Hugh Neilson 1844 - 1938

Telephone Pioneer

Hugh Neilson was born in Alloa (same hometown as George Brown), Scotland, and came to Canada in 1851. The sailing took 53 days. Neilson settled first in southwestern Ontario. That’s where he learned telegraphy with his father and and at 17 he became an operator. He moved to Toronto in 1869.

Neilson was one of the four founders of the Telephone Despatch Company and its first Manager. It was the first company to provide pioneer telephone services in Toronto.

He had one of the first four telephones installed in his beautiful Gothic Revival house (built in 1877) on Carlton Street. It was only three years after Alexander Graham Bell had invented the telephone and only one year after the first (Brantford-Paris) long distance phone call.

The Telephone Despatch Company’s first List of Subscribers (a very thin “phonebook”) was published in 1879. It counted 56 customers, including the four founders. The List didn’t give phone numbers. To make a call, you had to contact the operator who would relay the call to another customer who needed to be clearly identified. It was quite the operation. Customers were also connected via party lines with six to eight customers per line.

Among the first businesses “connected” by phone were merchants like the Robert Walker’s Golden Lion Store (dry goods) on King Street, a druggist at Yonge and Queen, the Telegram and the Globe newspapers, a restaurant on Yonge Street, the Grand Trunk Railway office, the Queen’s Hotel (predecessor of the Royal York Hotel), and a few more.

In 1881, the Telephone Despatch Company was taken over by the Bell Telephone Company. By that time, the company had 200 subscribers. Neilson was kept as the Manager. When he retired in 1896, he became the first pensioner at Bell.
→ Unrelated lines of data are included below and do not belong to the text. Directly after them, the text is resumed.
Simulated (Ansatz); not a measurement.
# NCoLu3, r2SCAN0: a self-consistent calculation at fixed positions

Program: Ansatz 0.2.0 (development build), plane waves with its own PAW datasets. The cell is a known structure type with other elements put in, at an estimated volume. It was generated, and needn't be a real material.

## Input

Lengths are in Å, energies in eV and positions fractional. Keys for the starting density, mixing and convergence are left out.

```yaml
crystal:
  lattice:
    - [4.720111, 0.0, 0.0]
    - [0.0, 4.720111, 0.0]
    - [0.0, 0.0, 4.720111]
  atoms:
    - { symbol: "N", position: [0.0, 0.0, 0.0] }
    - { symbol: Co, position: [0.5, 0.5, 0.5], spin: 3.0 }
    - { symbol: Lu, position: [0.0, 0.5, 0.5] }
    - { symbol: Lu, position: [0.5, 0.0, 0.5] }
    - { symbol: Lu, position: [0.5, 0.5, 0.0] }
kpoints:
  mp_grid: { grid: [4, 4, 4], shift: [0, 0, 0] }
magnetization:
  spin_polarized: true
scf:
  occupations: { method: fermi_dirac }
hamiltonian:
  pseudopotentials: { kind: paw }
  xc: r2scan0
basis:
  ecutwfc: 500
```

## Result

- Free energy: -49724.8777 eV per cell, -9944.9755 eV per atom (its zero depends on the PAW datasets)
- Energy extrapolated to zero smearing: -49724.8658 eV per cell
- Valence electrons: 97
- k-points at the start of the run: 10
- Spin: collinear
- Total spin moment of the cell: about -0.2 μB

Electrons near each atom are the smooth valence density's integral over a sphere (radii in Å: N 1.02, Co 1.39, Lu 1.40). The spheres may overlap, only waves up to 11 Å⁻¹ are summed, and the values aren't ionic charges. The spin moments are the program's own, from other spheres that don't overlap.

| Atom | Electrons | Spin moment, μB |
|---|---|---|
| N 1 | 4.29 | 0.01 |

The Neilson family at a cottage. Date and photographer unknown. Janet Neilson is standing a the back.

Neilson had also other interests. He lived a very active life and loved the outdoors and photography. He was a founding member of the Toronto Canoe Club and of the Toronto Camera Club. Neilson was also the first secretary of the Muskoka Lakes Association. He also travelled the world extensively, even in his old age.

Hugh Neilson died at age 93 in 1938. At the time of his death, he was the longest continuous telephone subscriber in the world.  He was buried in the Toronto Necropolis.

His daughter, pioneering Toronto Public Health Nurse Janet Neilson, grew up in the Carlton Street house. The story doesn’t say how much time she spent on the phone.